4. It calculates fitness scores for each method based on the formula 0.1 * metrics.mAP50.B. + 0.9 * metrics.mAP50.95.B..
5. It conducts a one-sided paired t-test, testing the hypothesis that the fitness score for preprocessing method 1 is greater than that for preprocessing method 2 (alternative = "greater").
6. It prints the results of the t-test.

paired_t_test_overview.R

This compares multiple CSV files containing cross-validation results by performing a pairwise t-test on a weighted combination metric derived from each file.

1. Load Necessary Libraries: It loads the tidyverse and broom libraries for data manipulation and statistical analysis.

2. Define Functions:

   • calculate_metric: This function calculates a weighted combination metric from the cross-validation results, where the metric is computed as 0.1 * metrics.mAP50.B. + 0.9 * metrics.mAP50.95.B..
   • perform_t_test: This function performs a one-sided t-test with the alternative hypothesis that the first dataset's metric is greater than the second dataset's metric.
   • compare_csv_files: This function reads CSV files from a specified directory, performs pairwise t-tests on the calculated metrics, and visualizes the results using a heatmap. It iterates over all pairs of CSV files, calculates p-values using the perform_t_test function, and populates a matrix with the results.

3. Example Usage:

   • It specifies the directory containing the CSV files (dir_location) and calls the compare_csv_files function to compare the CSV files within that directory.
   • The heatmap generated by the compare_csv_files function visualizes the p-values resulting from the pairwise t-tests. Lower p-values indicate a more significant difference between the compared datasets.

pairwise_t_tests.R

1. Load Libraries: The script starts by loading the necessary libraries, including stringr, dplyr, kableExtra, and tibble.

2. Define Functions:

   • fitness: This function calculates a fitness metric based on the weighted sum of metrics.mAP50.95.B. and metrics.mAP50.B. from the input data.
   • calculate_t_tests: This function conducts paired t-tests between all combinations of columns in the input data frame and returns a matrix of p-values.
   • generate_latex_table: This function generates LaTeX code for a table from the results of the t-tests. It includes conditional formatting to highlight statistically significant results.

3. Data Processing:

   • The script reads CSV files from a specified directory and creates a data frame (df) containing fitness metrics calculated using the fitness function.

4. T-Test Calculation:

   • The calculate_t_tests function is then applied to the df data frame to compute pairwise t-tests between different experiments based on their fitness metrics.

5. Generate LaTeX Code:

   • Finally, the generate_latex_table function converts the t-test results into LaTeX code for creating a formatted table. It includes conditional formatting to highlight statistically significant results.

6. Print LaTeX Code:

   • The generated LaTeX code is printed to the console.

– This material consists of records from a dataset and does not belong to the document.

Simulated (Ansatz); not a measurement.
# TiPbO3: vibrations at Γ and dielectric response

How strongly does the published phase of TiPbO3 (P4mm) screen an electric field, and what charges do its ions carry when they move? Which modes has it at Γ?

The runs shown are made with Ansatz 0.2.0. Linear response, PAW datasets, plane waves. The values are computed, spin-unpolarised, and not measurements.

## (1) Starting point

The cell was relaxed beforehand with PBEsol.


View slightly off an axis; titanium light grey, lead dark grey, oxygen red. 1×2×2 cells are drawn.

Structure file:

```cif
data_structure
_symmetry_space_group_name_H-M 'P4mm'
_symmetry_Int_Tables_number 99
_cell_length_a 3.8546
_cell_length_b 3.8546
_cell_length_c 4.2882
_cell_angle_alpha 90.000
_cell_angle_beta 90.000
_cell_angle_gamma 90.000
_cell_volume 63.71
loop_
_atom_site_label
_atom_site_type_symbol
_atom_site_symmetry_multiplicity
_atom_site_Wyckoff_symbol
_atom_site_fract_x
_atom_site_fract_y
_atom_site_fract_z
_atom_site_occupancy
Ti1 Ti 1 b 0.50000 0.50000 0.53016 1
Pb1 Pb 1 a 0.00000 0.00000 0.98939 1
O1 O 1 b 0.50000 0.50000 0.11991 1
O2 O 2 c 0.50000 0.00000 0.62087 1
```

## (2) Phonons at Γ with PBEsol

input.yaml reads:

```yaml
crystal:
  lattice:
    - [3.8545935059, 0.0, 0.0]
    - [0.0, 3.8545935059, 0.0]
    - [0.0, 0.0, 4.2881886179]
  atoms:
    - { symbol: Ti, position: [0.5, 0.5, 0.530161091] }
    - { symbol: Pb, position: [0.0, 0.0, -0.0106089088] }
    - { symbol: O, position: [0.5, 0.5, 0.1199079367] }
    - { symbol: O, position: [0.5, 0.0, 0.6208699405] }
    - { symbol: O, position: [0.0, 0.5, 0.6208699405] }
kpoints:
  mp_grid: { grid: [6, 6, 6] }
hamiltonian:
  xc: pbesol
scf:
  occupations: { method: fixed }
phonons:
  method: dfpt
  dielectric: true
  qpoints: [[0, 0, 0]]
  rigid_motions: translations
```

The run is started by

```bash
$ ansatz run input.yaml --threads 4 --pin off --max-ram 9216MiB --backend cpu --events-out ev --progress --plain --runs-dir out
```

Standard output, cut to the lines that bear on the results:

print_cross_validation_overview.R

The reads CSV files containing cross-validation results from a specified directory, calculates a fitness metric based on the weighted sum of metrics.mAP50.95.B. and metrics.mAP50.B., and then summarizes statistics for a specific metric across different experiments.

1. Load Necessary Libraries: The script loads the stringr library.

2. Define File Paths and Experiment IDs: It specifies the directory containing the CSV files and assigns experiment IDs to each file based on their names.

3. Define Fitness Function: The fitness function calculates the fitness metric based on the specified weights for metrics.mAP50.95.B. and metrics.mAP50.B..

4. Define Parameters: The script defines a vector parameters containing the names of metrics to analyze. It selects the fifth parameter (metrics.mAP50.95.B.) for analysis.

5. Loop Through Files: It iterates over each CSV file in the specified directory.

6. Data Processing:

   • For each file, it reads the CSV data.
   • It checks if the number of rows in the CSV data is not equal to 10. If not, it removes duplicate entries based on the first 38 characters of the name column.
   • It calculates the fitness metric for each file and stores the specified parameter (metrics.mAP50.95.B.) in a temporary data frame.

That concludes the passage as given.